By the end of the week, how will students demonstrate their achievement of the learning objectives and their ability to answer the guiding question? How will you evaluate their learning?

At School in the Park, we favor authentic assessments over traditional tests. Authentic assessments evaluate students’ ability to apply the skills and knowledge that they’ve learned throughout the week, whereas tests focus more on memory recall, reading comprehension, and writing skills. That isn’t to say that authentic assessments shouldn’t involve reading and writing; simply that the performance tasks students are being evaluated on reflect the work they’ve been doing all week, in content and in style.

For example, let's revisit the media curriculum sample from the Learning Objectives page:

An authentic assessment of students’ achievement of this objective would be for students to apply the knowledge of photography and advertising techniques that they’ve been learning all week, as well as skills they’ve learned in digital photography and Photoshop, to create their own media piece targeted to a specific audience. To provide a balanced opportunity for all students to demonstrate their understanding no matter their strengths, a helpful component of the assessment would be a written or oral explanation to accompany the art piece. That way, if a student’s understanding is unclear from the media piece alone, the student still has a chance to show what they have learned in a way that is comfortable for them. The museum educator would then evaluate the students’ work against a rubric; more on that below.

Compare the richness and fun of this type of assessment to a standard multiple choice/short answer test!

The authenticity of this assessment could be further enhanced by structuring it to mimic the way that a professional would take on this kind of task. For example, by giving each student an imaginary client who has a specific request, and requiring each student to pitch their final product to the client at the end. Adding these elements makes the process more realistic—and therefore, fun—to the students, while also giving them a window into a type of work they might not otherwise have been aware of.

Here are some more examples of authentic assessments:

Authentic assessments also reinforce the authentic connections that you are threading into your curriculum for the week. They reflect the type of work people in this field do in the real world, and/or produce a final product that lives in the real world (e.g. the nutrition label cheat sheet).

--> Resources on developing assessments can be found in the SITP Resource Library: (Click on “Assessments” in the table of contents on the left).

Whatever assessment you choose, set your students up for success by:

  • Making sure that the students will have all the knowledge and skills they need by the time they are asked to do the assessment (if not, the scope may need to be made smaller)
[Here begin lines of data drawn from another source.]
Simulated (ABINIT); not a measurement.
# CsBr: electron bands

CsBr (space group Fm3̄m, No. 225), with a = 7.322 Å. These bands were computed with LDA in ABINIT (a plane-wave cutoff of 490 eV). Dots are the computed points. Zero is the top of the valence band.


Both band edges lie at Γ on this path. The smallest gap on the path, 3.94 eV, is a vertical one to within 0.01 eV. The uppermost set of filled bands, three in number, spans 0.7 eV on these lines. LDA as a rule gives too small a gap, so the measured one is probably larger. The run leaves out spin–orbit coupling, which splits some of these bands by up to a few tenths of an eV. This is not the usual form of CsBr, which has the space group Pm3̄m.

  • Explaining the assessment to the students at the beginning of the week, so that they know where they are headed

  • Giving them the rubric ahead of time, so that they know what is expected of them and exactly how to get a good grade (this may mean that you create your rubric in kid-friendly language, or a version of your rubric in kid-friendly language)

  • Checking for understanding on the assignment and providing an example of excellence (e.g. if you’re asking the students to make a PSA, show them some examples of PSAs so they understand what they are supposed to do and have an idea of the quality they should aim for)

  • Making sure they have enough time to complete the assignment and to do a great job on it; if doing a great job on the assignment would take more time than you are willing to allot, then, again, the scope may need to be reined in

  • Allowing students to demonstrate learning in more than one way, to account for their different strengths and abilities (e.g. creating artwork + writing or speaking about it)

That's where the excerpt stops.